Fulvio Testa was born in Verona, Italy in 1947. He is the author and illustrator of the well-loved children’s books: The Endless Journey and A Long Trip to Z, as well as the Harvard Classics Edition of Elizabethan Drama. As an artist, his watercolors and paintings have been exhibited internationally in museums, libraries and galleries since 1976. These include such establishments as the Museum of Modern Art in California, Denise Cadé Gallery in New York, The Art Institute in Chicago, The Fogg Museum at Harvard University in Massachusetts and the Museso d’Arte Moderna in Italy. Testa’s works on paper have been the subject of essays by: art critic Karen Wilkin, The New York Times critic John Russell, and former National Endowment for the Arts Director, Dana Gioia. W.S. Piero’s poems accompanied his 2004 solo exhibition catalogue.

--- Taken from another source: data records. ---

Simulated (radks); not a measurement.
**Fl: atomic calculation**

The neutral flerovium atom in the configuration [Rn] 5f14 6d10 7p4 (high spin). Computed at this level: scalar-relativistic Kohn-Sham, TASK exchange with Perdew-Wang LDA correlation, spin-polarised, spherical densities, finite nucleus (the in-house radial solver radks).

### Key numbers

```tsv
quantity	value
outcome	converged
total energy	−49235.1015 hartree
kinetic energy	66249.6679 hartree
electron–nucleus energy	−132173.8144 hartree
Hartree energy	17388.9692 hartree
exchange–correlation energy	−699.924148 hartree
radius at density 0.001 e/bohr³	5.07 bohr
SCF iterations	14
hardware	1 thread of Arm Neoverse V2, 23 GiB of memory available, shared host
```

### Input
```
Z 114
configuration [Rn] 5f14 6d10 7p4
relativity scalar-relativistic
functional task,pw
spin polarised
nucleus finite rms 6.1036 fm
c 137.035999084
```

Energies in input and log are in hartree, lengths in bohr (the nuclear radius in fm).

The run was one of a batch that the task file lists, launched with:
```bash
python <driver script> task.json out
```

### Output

In his artwork, Fulvio Testa creates watercolor landscapes of the Italian countryside. The landscapes are vast and uninhabited. More impressions then realistic depictions, the landscapes seem distant. Consequently, the viewer is encourages to further approach the image and search for recognition. However, instead of affirming a specific place, the viewer is faced with the formal qualities comprising the image: dripping washes of color, and staccato lines. One realizes that it is not so much a particular landscape as it is a manifestation of the artist’s inner world. As the art writer Charles Martin said, “…these vast landscapes are simultaneously spaces within us.” Fulvio Testa creates images that hold both the exterior and internal realms and he invites the viewer to participate in both.
The artist presently divides his time between New York and Verona.